Moroccan Recipes: Authentic Moroccan Recipes
Morocco’s rich and sumptuous history has not only put the country firmly on the travelers’ trail but also on the world culinary stage. Moroccan food draws from various influences: Arab, African and Mediterranean, all of which left their mark on its past. This variety and the unique skill of marrying tastes and flavours has resulted in some of the most celebrated dishes among the culinary classics and has rightly elevated Moroccan cuisine to one of the finest in the world.
This guide is your introduction to the Moroccan kitchen and cuisine. You will discover Moroccan recipes that reflect traditional classics: sensual, exotic and colourful.
Before we start, we focus on Moroccan ingredients and Moroccan spices used in cooking. You will learn about the importance of saffron and argan oil in Moroccan cooking and the blend of spices, known as ras el hanout, used in many dishes.
Start by exploring Moroccan salads and appetizers. Salads in Morocco are different to what you would expect and eaten with generous quantities of bread. They are prepared with cooked vegetables flavoured by herbs and spices in typical Moroccan fashion, and served alongside a main course such as a tagine or a couscous.
Next, enjoy soups, breads and pastries. Try traditional Moroccan bread, heavy-textured and spicy, and the basic Moroccan soup, harira, with lentils, chick peas, vegetables and meat. Another classic is bissara, a filling winter pea soup. Make the classic Moroccan pastry bastilla, a pigeon pie topped with cinnamon or try briwat, little savoury pastries filled with a variety of fillings.

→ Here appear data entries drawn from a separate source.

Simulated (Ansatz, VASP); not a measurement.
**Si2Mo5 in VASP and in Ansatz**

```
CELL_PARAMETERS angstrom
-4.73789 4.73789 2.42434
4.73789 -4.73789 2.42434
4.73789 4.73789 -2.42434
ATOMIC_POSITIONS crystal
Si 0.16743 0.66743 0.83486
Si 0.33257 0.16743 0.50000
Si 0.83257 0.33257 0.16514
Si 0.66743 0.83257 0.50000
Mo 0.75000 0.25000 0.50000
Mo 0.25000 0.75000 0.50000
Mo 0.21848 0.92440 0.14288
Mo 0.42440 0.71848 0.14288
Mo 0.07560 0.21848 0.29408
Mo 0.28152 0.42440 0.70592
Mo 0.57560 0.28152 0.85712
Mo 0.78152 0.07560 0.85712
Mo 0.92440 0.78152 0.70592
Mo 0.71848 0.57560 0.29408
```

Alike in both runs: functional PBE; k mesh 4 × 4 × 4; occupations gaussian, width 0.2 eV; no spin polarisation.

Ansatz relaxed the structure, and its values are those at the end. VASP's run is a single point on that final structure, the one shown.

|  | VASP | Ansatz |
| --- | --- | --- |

Next are Morocco’s defining national dishes: couscous and tagine. Couscous can be served as the main dish with vegetables, chicken and fish stews or sweetened as an entremet after the main course and before fruit or dessert. For tagine, we feature some favourites such as chicken tagine, djadj bel hamid, with preserved lemons and olives and lamb tagine, tajine barkouk, with almonds, apricots and prunes.
Grills and roasts include the famed Moroccan kebab, brochettes, with pieces of beef and lamb flavoured by cumin and paprika and a modern twist on the Berber lamb feast, meshwi.
Finally, the desserts and drinks section features treats such as cornes de gazelle, a refined sweet shaped like a gazelle’s horn, ghrayef, a round short cake, the indispensable a’tay, Moroccan tea, and sharbat, sublime concoctions mixed with milk.